Employers Push Ineligible Dependents Out of Health Plans
Tuesday, October 13, 2009
Are your marriage certificate and your kids' birth certificates handy? You may need them to continue health coverage for your family or if you start a new job.
Call it a sign of the times: A growing number of area employers, including the Commonwealth of Virginia, Johns Hopkins University and the Navy Federal Credit Union, are cracking down on workers who enroll ex-spouses, over-age children, grandchildren and others not entitled to coverage under their health plan. It's a cost-control strategy that Ford, AT&T and other Fortune 500 companies have used for years.
"Employers are seeing costs go up 10.5 percent yearly. Changing plan design and contribution strategies can only go so far," said Michelle Futhey, executive vice president with Aon Consulting's health and benefits practice.
"Contribution strategies," for anyone not familiar with the term, means shifting health plan costs to employees.
Dependent eligibility audits, where employers demand that workers and retirees show documents proving that their claimed dependents qualify for health benefits, are quickly becoming the norm, said Jeri Stepman, a senior adviser at Watson Wyatt, an Arlington-based benefits consultancy. More than 60 percent of large U.S. companies conducted such audits this year, compared with fewer than half in 2007, according to the firm's survey of 489 employers. Even more companies are expected to conduct such audits next year.
Many state and local agencies also are auditing dependents, although the federal government is not. Federal health plan participants are only required to show proof when they add a dependent to their policy, according to an Office of Personnel Management spokesman.
Employee nutritional counseling, diabetes management, gym discounts and other trendy wellness initiatives might show results over many years. But for guaranteed savings, nothing beats weeding out people an employer never intended to cover, said David Chojnacki, vice president of Budco Health Service Solutions, which has conducted dependent audits for more than two dozen Fortune 500 companies.
Chojnacki said his firm, based in Highland Park, Mich., conducted an audit of 650,000 dependents at AT&T in 2006, turning up 50,000 ineligibles. Removing them from the insurance rolls, he said, saved the company $100 million a year. AT&T spokesman Walt Sharp would not comment on that claim but confirmed that the company had "taken steps to audit eligibility and to install controls to validate dependent eligibility on an ongoing basis."
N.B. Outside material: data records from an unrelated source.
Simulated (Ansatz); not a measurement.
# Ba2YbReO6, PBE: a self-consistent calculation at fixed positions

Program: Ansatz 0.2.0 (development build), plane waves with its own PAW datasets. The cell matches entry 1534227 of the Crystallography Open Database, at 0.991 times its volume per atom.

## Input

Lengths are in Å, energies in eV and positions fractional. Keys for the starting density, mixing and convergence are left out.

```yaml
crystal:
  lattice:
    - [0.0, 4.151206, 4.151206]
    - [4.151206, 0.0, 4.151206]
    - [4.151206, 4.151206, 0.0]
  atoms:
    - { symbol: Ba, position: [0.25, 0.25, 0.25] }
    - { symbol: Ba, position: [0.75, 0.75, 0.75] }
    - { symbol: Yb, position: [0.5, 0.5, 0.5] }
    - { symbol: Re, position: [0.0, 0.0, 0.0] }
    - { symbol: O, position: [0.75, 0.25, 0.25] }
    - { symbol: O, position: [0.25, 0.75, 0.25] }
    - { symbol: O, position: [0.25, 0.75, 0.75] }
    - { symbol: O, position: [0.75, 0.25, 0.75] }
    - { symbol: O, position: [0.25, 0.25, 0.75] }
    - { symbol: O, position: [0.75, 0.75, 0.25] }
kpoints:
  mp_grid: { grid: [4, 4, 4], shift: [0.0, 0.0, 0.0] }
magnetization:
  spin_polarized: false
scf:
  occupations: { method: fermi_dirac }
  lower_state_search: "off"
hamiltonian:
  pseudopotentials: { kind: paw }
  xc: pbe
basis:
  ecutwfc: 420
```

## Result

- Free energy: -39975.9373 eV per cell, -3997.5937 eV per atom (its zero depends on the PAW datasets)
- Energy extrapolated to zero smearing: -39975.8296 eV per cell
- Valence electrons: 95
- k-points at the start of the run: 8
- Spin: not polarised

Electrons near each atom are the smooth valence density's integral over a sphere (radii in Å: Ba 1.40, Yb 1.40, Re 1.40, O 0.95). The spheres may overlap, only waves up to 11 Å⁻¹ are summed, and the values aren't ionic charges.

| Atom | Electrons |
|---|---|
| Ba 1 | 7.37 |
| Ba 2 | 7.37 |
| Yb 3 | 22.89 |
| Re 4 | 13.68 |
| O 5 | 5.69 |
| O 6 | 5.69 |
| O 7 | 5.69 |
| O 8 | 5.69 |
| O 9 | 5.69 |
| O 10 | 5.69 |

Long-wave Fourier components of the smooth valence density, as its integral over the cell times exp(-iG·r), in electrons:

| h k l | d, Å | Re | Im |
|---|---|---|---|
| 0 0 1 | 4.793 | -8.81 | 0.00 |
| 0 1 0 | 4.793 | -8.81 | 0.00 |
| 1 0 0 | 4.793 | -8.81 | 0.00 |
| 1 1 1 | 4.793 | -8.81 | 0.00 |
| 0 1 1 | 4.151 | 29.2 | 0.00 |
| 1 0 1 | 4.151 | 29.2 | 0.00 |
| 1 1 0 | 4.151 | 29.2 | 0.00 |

A recent audit of 14,000 dependents and spouses on Johns Hopkins' health plan turned up 454 ineligibles, said Heidi Conway, the university's senior director of benefits. Culling them saved the university an estimated $2 million a year.
"It's part of our fiduciary responsibility to control health plan costs," Conway said.
The Washington Post began auditing dependents in its health plan several years ago.
Unions generally go along with the audits and in some instances work with management to get reluctant employees and retirees to go along. "We used to hear complaints," said Martha Flagge of the Communications Workers of America, which represents workers in companies that do audits. "But once we explain that they help keep health care affordable, employees understand."